One of the fundamental concepts in percentage calculation involves using the percentage formula. This formula is a helpful tool in mathematics to determine what fraction or portion a part is of a whole, expressed as a percent. The percentage formula is:\[ \text{Percentage} = \left( \frac{\text{Part}}{\text{Whole}} \right) \times 100 \]This formula allows us to calculate the portion of the whole that the part represents, and then multiply by 100 to convert this fraction into a percentage. It's commonly used in various fields such as finance, statistics, and even in everyday calculations. To apply this formula effectively, ensure you clearly identify the 'part' and 'whole' from the context of the problem.

To calculate percentages accurately, understanding the part-whole relationship is crucial. This relationship involves identifying how much of a 'whole' a 'part' constitutes. In the exercise given, 100 is considered the 'part', while 750 is the 'whole'. When pondering the part-whole relationship, consider it this way:

• The 'whole' is the total amount or 100%, in this case 750.
• The 'part' is a section or proportion of this whole, namely, 100 in this exercise.

By mastering this concept, you'll be able to apply it in various problems where it’s necessary to ascertain the proportion of a whole that a part represents, expressed as a percentage.
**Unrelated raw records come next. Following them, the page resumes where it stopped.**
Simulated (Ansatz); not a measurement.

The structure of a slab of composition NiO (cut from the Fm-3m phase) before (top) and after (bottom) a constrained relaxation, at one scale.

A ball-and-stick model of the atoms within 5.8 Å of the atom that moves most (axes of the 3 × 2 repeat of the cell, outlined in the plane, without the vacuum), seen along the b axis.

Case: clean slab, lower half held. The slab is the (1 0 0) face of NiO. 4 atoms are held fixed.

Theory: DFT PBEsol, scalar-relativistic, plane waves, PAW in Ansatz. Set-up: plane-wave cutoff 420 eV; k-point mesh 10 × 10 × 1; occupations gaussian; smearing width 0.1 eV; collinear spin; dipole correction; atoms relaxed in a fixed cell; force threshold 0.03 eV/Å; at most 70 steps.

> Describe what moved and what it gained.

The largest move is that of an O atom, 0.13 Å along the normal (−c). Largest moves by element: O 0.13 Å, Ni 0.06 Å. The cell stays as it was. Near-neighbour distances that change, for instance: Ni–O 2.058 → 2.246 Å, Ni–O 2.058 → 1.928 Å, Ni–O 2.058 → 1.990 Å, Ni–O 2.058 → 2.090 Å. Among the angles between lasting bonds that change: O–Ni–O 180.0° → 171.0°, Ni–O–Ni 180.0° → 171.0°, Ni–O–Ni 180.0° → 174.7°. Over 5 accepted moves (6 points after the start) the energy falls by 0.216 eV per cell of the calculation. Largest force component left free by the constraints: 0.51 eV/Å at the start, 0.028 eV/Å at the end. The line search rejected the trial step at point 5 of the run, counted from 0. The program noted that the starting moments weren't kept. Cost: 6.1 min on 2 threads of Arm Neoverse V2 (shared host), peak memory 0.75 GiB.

Breaking down a problem into manageable steps provides clarity and helps avoid confusion, especially when dealing with percentage calculations. Here’s a quick overview of how the step-by-step solution helps in understanding the exercise:

• Step 1: Know the Problem
  Determine which numbers represent the part and the whole. In our exercise, we've identified 100 as the part and 750 as the whole.
• Step 2: Apply the Formula
  Using the percentage formula, you substitute the values to set up your equation.
• Step 3: Calculate the Fraction
  Divide the part by the whole, \( \frac{100}{750} \), to find the fraction of the total.
• Step 4: Convert into a Percentage
  Multiply the result by 100 to change the decimal to a percentage. Keep computation results clear and precise.

By systematically following these steps, one can solve percentage problems efficiently, simplifying the process with organized calculations.